These are expressions of our true self peaking through.

We can choose to stifle them, ignoring our design, or we can choose to embrace them, to recognize of a bit of our true selves that has been revealed.

Follow your bliss.

For Parents: When asked how parents could help their children follow their bliss, Joseph Campbell answered thoughtfully, “You have to know your child and be attentive to the child.” The best way to do this is through youth centered conversations.

Monday, February 25, 2013

Our Family Rules! and Our Family Rules.

"Our Family Rules!" My oldest daughter, Anna, said the other day that she has the best family ever. This is especially encouraging since this has been a tough year and a half for us. In the past 18 months, I secluded myself for an extra few hundred hours (on top of regular work hours) while I was writing my doctoral dissertation, I graduated with my doctorate of ministry degree, I lost my job, our family left the only church any of of us have ever really known, we started a home church and our children changed schools majorly disrupting their social lives. Only a few of those friendships have withstood this upheaval, so they are still in the transition time of building new friendships.

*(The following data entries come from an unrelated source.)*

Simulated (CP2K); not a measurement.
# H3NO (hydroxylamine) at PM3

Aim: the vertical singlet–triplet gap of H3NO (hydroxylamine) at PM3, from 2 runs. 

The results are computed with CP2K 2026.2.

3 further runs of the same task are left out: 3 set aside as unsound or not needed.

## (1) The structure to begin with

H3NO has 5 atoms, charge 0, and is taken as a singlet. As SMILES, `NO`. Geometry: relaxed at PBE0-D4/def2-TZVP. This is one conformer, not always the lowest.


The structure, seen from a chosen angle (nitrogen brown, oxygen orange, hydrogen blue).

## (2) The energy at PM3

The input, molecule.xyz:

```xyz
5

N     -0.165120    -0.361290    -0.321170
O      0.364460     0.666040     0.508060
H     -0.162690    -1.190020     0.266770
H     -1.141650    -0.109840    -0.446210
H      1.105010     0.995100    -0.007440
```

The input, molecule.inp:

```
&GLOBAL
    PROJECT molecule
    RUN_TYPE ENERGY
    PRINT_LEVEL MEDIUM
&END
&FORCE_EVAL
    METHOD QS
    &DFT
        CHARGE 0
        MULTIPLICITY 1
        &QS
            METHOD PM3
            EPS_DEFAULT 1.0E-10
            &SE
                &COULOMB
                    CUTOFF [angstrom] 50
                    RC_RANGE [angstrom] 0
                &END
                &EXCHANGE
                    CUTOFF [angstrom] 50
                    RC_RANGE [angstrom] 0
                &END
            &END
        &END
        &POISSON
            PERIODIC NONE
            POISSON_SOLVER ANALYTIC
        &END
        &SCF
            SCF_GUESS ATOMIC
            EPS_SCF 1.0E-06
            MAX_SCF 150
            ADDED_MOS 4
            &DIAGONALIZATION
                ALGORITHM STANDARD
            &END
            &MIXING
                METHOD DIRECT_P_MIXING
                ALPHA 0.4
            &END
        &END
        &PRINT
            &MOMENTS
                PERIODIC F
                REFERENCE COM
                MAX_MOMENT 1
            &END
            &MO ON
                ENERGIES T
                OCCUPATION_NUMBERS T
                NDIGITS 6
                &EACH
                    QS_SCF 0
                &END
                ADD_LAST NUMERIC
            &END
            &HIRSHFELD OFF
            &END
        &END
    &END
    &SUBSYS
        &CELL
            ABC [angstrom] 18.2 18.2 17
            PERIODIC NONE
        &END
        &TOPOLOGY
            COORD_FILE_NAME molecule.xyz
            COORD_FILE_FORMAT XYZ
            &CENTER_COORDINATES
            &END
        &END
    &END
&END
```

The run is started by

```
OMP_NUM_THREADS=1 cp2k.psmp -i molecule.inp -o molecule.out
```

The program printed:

I'm glad that she feels our family has been the rock that it needed to be to offer her the security and confidence to go through this difficult time.

But, that's not what I am writing about today. Today, I want to tell you about our family rules. As in The 10 Commandments of the Zirilli family.

It was suggested that it might help bring some sanity to our home to have some set of basic rules, guidelines for our lives. A reminder to us as parents and to our children what life in the Zirilli home is all about. So I decided that we should have a family meeting to discuss what our family rules should be.

As you might imagine, I was really excited about the awesome potential!

I explained that if we had a set of rules that was constant, it would be easier for everyone to follow the rules and discipline would be more cut and dry. "Sounds great doesn't it!"

Our kids hated the idea and immediately shot it down. Katie, my very practical 14 year old declared, "It will just give us more random stuff to get in trouble for. No thank you."

I was taken aback. I guess I approached that subject all wrong! So, I dropped it and tried to figure out what God was saying and if my enthusiasm was off or my delivery.

Then, I found these pictures online and decided to try again, with a more positive spin.

 
Contemporary Living Room design by Los Angeles Interior Designer Jill Wolff Interior Design

"What do you think about doing something like this."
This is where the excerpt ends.